Passion Drives Action to Minimize Increasing Growth
~ By Vicky Boyd
With development of prime farmland occurring all around them, a small group of Merced County residents had reached a tipping point in the early 1990s. Led by Linda Macedo, Eleanor Lema and a few other members of the Merced chapter of California Women for Agriculture, they wanted a way to protect the limited resource while still allowing agriculture to thrive.
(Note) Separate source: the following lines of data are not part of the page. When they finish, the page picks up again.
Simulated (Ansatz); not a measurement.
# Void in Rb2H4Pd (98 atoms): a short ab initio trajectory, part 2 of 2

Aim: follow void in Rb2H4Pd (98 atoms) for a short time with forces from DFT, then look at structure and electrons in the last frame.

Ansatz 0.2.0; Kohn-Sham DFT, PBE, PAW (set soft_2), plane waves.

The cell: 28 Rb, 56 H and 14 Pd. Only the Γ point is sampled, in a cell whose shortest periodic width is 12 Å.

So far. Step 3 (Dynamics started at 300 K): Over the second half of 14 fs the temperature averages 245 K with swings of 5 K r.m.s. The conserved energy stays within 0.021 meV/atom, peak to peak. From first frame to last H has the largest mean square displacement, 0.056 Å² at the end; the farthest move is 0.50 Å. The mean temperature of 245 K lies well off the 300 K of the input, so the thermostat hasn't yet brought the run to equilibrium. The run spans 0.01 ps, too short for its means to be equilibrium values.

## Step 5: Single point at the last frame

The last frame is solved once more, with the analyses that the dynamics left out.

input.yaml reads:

Their solution was the formation of the Merced County Farmland and Open Space Trust, which at the time it was established in 1993 was a novel concept, said Maxwell Norton, a University of California Cooperative Extension farm advisor emeritus for Merced County. “Most of the early land trusts were environmental trusts for habitat or primarily open space trusts,” he said. “At the time, we really didn’t know exactly where we were going so we called it farmland and open space trust because we were also open to rangeland.”
As the Merced County efforts grew, the trust eventually merged with three other regional programs in 2004 to form the Central Valley Farmland Trust and focus on their strength – irrigated prime farmland. More than a decade later, the CVFT merged with the Brentwood Agricultural Land Trust in 2017 to form the California Farmland Trust.
At the time of the Merced trust’s formation, Merced County was one of the top 10 counties in the nation in terms of farmgate value. “There was a lot of development going on that wasn’t in the best interest of farming,” said Diana Westmoreland Pedrozo, one of the trust’s founding members.
Even early on, the Merced land trust proved successful. According to a 2007 article from the California Planning & Development Report, Merced County had nearly 10,000 acres held in agricultural easements. That was more than any other county in the state, and the publication credited the 1993 establishment of the Merced land trust.
Although the Merced County Farm Bureau was not directly involved with the trust formation, then Executive Director Mike Wade said it was supportive and provided meeting space. Farm Bureau members also were concerned about the pace of development. “There was just this very high interest in farmland protection,” he said. “Farm Bureau was driving it to a great degree. I was testifying at the Board of Supervisors almost every week or two on applications to convert farmland.”
Thinking Outside The Box
Macedo, along with a few forward-thinking CWA members, began talking among themselves about how they could protect farmland from development while still allowing farming to continue.
A farmland trust allows just that. Willing landowners either donate or sell their development rights to the trust. Landowners can continue to farm whatever crops they want, and they’re free to sell the land or pass it on to the next generation with the caveat that it remains in agriculture. When they first proposed the Merced land trust, Norton said, they conducted several outreach meetings to educate the public about the concept. CWA members also sought help from the American Farmland Trust with educational efforts. While most of the reception from farmers was positive, he said there were a few people who were suspicious of any outsiders.
Norton pointed out that placing land in a trust is 100% voluntary and involves a complex set of legal transactions to ensure the land, the owners, and the trust are all adequately protected. “We don’t go out and try to talk people into it — the initiative is from the landowners themselves,” he said. “And we always have more applications than we have funds for.”
Westmoreland Pedrozo viewed the farmland trust as providing another option for landowners. “It offers people alternative and different ways to operate and use different tools to make their operation more successful and sustainable, both financially and under the rules and regulations of California,” she said.
Describing the formation of the Merced land trust as a grassroots effort, Wade said, “It was leaders in the farming community that wanted to see it happen. They had a vision and created the trust.”
A life-long resident of the northern San Joaquin Valley, Norton said he’s had a ring-side seat watching development of the region’s farmland over the years. Some of it was straight development while in other cases it involved dividing larger parcels into ranchettes. “Ever since post-World War II, the San Joaquin Valley has been growing pretty fast,” said Norton, who also serves on the CFT Board of Directors. So fast, in fact, that some believed the northern San Joaquin Valley would eventually expand to meet the San Francisco Bay Area.
Wade, who recently joined the CFT Board, said it was hard to pinpoint just one cause for the growth that spurred the Merced farmland trust formation. In the early 1990s, the county was grappling with policy issues and was also dealing with general plan revisions and antiquated subdivisions.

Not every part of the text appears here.